In 1985 Cartoon artist Alison Bechdel inadvertently created the Bechdel test, which can be applied to any movie, TV show, or book. The criteria are threefold: in the story there must be (1) at least two women, (2) who talk to each other, (3) about anything other than a man. The amount of movies that don’t meet this bar are disturbingly low. Why is this? Beyond blatant sexism in Hollywood, the problem has its roots in lack of female representation in behind-the-scenes film production.

The New York Film Academy has released an infographic that shows the vast disproportion of female to males in the industry. Among the top 6 prestigious (and, consequently, lucrative) jobs, women barely crack the 25% mark, with especially abysmal representation in cinematography (2%).


Across the industry there is a perception that the film industry is a gendered market place; directing a profitable movie is a “man’s game” while women feed more into a niche, independent audience. A recent report by the Female Filmmakers Initiative (co-founded by Sundance Institute and Women in Film, LA) cites the predominance of men in gate-keeping positions and a male-dominated industry socialization process as one of the reasons why women have less opportunity to climb the ranks within their field. The same study mentions that women are provided with little support and few opportunities, and that their women’s competency was constantly doubted, especially in certain types of films or aspects of production, such as commanding a large crew.

This is not the only male-dominated field where these issues are presented. In STEM, women face similar hardships; as WOW reports in their Review of the Current Research on Women in Community College STEM programs, women in STEM classrooms often experience a “chilly climate”, where they report being the only woman in the classroom, feeling isolated and unsupported, and with faculty who have lower expectations of their abilities to succeed. Lack of academic and social support also played a role: female students reported less guidance and counseling, leading to a lack of understanding of career and academic pathways in their field.

WOW’s report also includes best practices to close the gender gap, which are applicable to the sub-fields within the film industry where women are also underrepresented. Gender targeted recruitment strategies (including outreach information that prominently show women), endorsing viable and diverse role models (including the opportunity for prospective students and professionals to interact with expert, experienced women), and staff development within the field (including training on gender equality and nondiscrimination) are viable ways to begin closing this vast gender gap.

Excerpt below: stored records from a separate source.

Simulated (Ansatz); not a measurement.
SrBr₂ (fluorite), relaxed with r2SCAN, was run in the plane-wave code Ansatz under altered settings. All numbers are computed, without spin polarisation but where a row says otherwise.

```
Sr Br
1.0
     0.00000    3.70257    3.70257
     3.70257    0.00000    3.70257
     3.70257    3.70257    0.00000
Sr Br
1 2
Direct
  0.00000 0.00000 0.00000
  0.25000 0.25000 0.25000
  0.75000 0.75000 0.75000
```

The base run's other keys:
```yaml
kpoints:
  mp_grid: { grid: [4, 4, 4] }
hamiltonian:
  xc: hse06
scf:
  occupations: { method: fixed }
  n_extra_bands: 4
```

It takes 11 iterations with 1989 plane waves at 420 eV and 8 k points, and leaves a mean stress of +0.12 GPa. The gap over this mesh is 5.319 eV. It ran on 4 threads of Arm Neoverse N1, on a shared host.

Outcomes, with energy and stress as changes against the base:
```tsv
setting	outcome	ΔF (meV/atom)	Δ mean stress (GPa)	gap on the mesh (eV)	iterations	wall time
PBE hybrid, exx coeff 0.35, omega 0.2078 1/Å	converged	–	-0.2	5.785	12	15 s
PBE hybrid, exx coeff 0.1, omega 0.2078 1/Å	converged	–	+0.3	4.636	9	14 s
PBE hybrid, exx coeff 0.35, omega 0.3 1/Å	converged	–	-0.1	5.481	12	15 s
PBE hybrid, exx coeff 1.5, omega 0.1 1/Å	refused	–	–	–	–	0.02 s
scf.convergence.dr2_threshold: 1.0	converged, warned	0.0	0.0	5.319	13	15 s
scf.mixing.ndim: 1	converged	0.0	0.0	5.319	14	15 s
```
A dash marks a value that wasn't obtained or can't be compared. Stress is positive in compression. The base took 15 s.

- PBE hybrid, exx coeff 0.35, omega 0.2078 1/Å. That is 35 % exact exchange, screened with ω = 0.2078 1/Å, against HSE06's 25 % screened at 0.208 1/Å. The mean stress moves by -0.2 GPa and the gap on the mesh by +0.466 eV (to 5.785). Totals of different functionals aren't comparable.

The cry for more female-led movies has gained momentum within the last few years; Amy Schumer’s new comedy Trainwreck has made a whopping $82 million, and the all-female reboot of the 1984 classic Ghostbusters is set to be released in next year. What we can all hope for is that this trend continues and that need for more female filmmakers becomes more apparent.



Breaking Down Barriers, One Goal at a Time

I’ve always been a huge fan of soccer. As a Uruguayan, I often joke that our chief exports aren’t really soybeans, but soccer fanatics. Whenever the World Cup rolls around, I never miss a game, and I was devastated when Uruguay was knocked out by Colombia last summer. And let’s not even speak of this year’s embarrassing performance in the Copa America. But as much as Uruguay is soccer-obsessed, it’s always disconcerting to me that they have no significant female soccer presence on the global stage. The United States, however, is a whole different matter.

On July 5th, the United States beat Japan 5-2 in an astounding display of skill and sheer passion, rightly winning the title of World Champions. Carli Lloyd’s Hat Trick, which happened within the first sixteen minutes of play, was greeted in my living room with open mouths, incredulous laughter, and “can you believe that just happened??” stares. Although Japan made a good attempt to even the score, the game was truly a world class performance from world class players. This historic win, which makes it the United States Women’s National Team’s (USWNT) third World Title since 1999, can be seen as a manifestation of the legacy of Title IX, which was signed a little over 43 years ago.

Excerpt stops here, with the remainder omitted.